The lost art of authors’ photos

Where have all the photos gone? Those full bleed black-and-white portraits on the backs of novels showcasing the authors; those images that make you wonder about their gift for writing and maybe the lives they have led.

I received a copy of Cherry by Nico Walker in the mail this week. It’s one of the hot novels of the summer getting a big response, not just for the story but the author who’s in jail. One of the first things I did when the book arrived was look for the author’s photo, inside the dust jacket. That’s where it usually appears now, with few exceptions, and it’s typically a head shot. The back of the book is needed for promotional praise.
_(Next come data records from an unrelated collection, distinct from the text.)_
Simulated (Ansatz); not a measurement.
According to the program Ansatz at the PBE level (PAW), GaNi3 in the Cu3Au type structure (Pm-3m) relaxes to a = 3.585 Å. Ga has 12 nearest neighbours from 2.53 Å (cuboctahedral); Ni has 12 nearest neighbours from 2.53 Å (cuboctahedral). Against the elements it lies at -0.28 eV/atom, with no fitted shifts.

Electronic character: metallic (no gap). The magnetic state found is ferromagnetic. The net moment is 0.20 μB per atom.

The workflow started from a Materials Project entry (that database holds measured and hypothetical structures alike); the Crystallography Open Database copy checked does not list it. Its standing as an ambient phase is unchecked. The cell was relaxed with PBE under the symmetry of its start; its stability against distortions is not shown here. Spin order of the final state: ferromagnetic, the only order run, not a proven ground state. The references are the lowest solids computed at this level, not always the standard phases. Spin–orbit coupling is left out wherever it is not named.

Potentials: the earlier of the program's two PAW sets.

But look at when it wasn’t that way, when an author’s photo weighed in on the importance of his or her work and consumed the back of the book. Below are some of those I’ve captured from my library.

Truman Capote

Here’s Truman Capote from his second book, A Tree of Night and Other Stories, published in 1949. He’s looking seductively confident that he’s on his way to becoming a household name. This is before he published In Cold Blood (1966), for which he’s most famously known.

William Faulkner

Here’s another literary titan from the mid-20th century, the genius William Faulkner on the back of his novel The Mansion, published in 1959, the third book in his famous Snopes trilogy following The Hamlet and The Town. He, too, looks confident in his abilities, pipe in hand, having won the Nobel Prize in Literature in 1949.

Katherine Anne Porter

But what about all the hard work of writing? Instead of showcasing their confidence, some publishers put their authors at their desks for the photo, like Katherine Anne Porter in pearls. This is from her one and only novel Ship of Fools (1962). It took her forever to write it. Doesn’t she look relieved?

Grace Metalious

Grace Metalious, author of  the best-selling Peyton Place, shows herself hard at work on the back of the paperback edition of the 1959 sequel Return to Peyton Place. She’s comfortably concentrating on the typewriter but also looking a bit worried, as if she doesn’t know where to begin.

John Fowles

John Fowles turns aside from his typewriter on the back of his 1963 debut The Collector. That firm gaze with folded hands and carefully combed hair solemnly channels the creepiness of the novel’s socially repressed kidnapper, Frederick Clegg, as if he’s saying, “You must read this chilling story that will become a classic.”

Ian Fleming

But let’s lighten things up here with Ian Fleming, who on the back of his James Bond paperbacks holds a cigarette and a gun.

Mary McCarthy

And Mary McCarthy in Memories of a Catholic Girlhood (1957) who shares the family on the back of her autobiography, a Who’s Who of relatives we can ponder as we turn the pages of her story. Mary is the little girl in the middle.

Carson McCullers

And finally, one of my favorites, here’s Carson McCullers on the back of Clock Without Hands, published in 1961. She looks luxuriously exhausted, too tired to even hold up her cigarette. Such a burden she carried from being an overnight success with her first book, The Heart Is a Lonely Hunter (1940). Doesn’t it make you wonder what she has written in these pages, and make you want to read the book?